Under The Hood

Sharing socket for fun and profit

Recently I found myself asking the following question: what happens to a connected client when you decide to fork the process and continue to use that client in the child?

An example with a Redis client using the redis-rb library.

require 'redis'
def test
  redis = Redis.new(host: 'localhost', port: 6379)
  redis.set('foo', 'bar')
  pid = Process.fork do
    redis.get('foo')
  end
  Process.wait(pid)
end

I ran this function while running Redis's monitor command, which streams back every command processed by the Redis server:

1594802180.645273 [0 172.25.0.1:36494] "set" "foo" "bar"
1594802180.651845 [0 172.25.0.1:36498] "get" "foo"

It worked. It's interesting to note that the parent and the child are actually using two different sockets because the client ports are different, which implies they are two unique TCP connections to the server. It turns out this is because the Redis client, prior to executing any command, will first perform a safety check -- it will make sure the pid that established the connection is the same pid as the one that's executing the command; and if it detects it is no longer the original process, it will automatically disconnect and re-establish the connection before actually executing the command.

However, Redis client actually has an inherit_socket option, which disable this safety check and allow the child to share a socket with its parent.

Modified the above example with inherit_socket enabled:

def test
  redis = Redis.new(host: 'localhost', port: 6379, inherit_socket: true)
  redis.set('foo', 'bar')
  pid = Process.fork do
    redis.get('foo')
  end
  Process.wait(pid)
end

This returned:

1594802815.923194 [0 172.25.0.1:37060] "set" "foo" "bar"
1594802815.927888 [0 172.25.0.1:37060] "get" "foo"
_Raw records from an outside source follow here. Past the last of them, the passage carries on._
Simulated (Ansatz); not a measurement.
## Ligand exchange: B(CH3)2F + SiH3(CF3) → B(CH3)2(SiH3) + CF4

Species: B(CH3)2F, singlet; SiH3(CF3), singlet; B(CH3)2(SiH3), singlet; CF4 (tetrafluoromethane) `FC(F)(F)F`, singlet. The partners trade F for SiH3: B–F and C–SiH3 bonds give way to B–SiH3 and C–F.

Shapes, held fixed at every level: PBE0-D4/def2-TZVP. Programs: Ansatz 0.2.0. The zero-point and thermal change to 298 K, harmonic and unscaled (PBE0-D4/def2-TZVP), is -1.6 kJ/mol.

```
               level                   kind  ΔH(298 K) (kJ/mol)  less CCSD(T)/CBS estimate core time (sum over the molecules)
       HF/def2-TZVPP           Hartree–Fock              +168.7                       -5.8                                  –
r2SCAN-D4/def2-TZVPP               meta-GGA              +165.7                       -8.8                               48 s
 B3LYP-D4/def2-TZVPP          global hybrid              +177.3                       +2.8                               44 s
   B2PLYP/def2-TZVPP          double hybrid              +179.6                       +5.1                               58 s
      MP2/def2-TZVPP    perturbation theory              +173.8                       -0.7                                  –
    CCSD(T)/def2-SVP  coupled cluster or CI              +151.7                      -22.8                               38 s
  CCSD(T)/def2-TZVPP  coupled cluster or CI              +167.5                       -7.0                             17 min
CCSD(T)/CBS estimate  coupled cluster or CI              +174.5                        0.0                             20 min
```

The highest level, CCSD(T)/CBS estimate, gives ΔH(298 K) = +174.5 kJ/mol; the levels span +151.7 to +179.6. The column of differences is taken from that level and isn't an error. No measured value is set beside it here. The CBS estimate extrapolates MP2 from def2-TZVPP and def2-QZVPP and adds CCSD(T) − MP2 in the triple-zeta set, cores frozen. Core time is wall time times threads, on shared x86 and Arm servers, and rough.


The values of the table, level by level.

They are now sharing the same connection! This may seem enticing because (1) many storage system limit the max number of connections allowed (2) establishing TCP connections are relatively slow and expensive comparing to re-using existing connections (this is why connection pool is popular). Except there is a reason that the inherit_socket is listed under Expert-Mode Option in the redis-rb client doc, with a warning stating "Improper use of inherit_socket will result in corrupted and/or incorrect responses".

To understand what "improper use" consists of, let's first refresh some fundamentals of operating systems and networking.

In operating systems, a fork creates a child process with its own address space but duplicates all the memory segments of the parent. This includes the parent's file descriptor table that maps file descriptors to entries in the open file table.

What does socket have to do with this? A socket in UNIX operating system is a file. And every file has a reference count maintained in the open file table, representing number of descriptors that are currently open and refer to this file. When a process with an open socket descriptor is forked, the reference count is incremented and the socket descriptor is copied. This is what allows parent and child processes to share the same socket (and yes, the socket will only close when both parent and child close their socket descriptors).

Having multiple processes sharing the same socket becomes quite risky when they are running in parallel (which is almost always the case given the main motivation of forking is to introduce parallel processing). Even though the underlying OS socket operations send and recv are atomic, in the case of stream socket, partial message may be sent/received and stored in the socket buffer and get interleaved with the sending/receiving of another process, resulting in data corruption. Most socket libraries are not thread-safe.

So it turns out that it is technically possible for parent and child to share the same socket (and is in fact the default outcome upon forking); but unless the program guarantees no two processes can communicate via the socket at the same time, it is critical to have some sort of interprocess locking mechanism in place.

That said, using a connection pool would make a much, much, much safer option.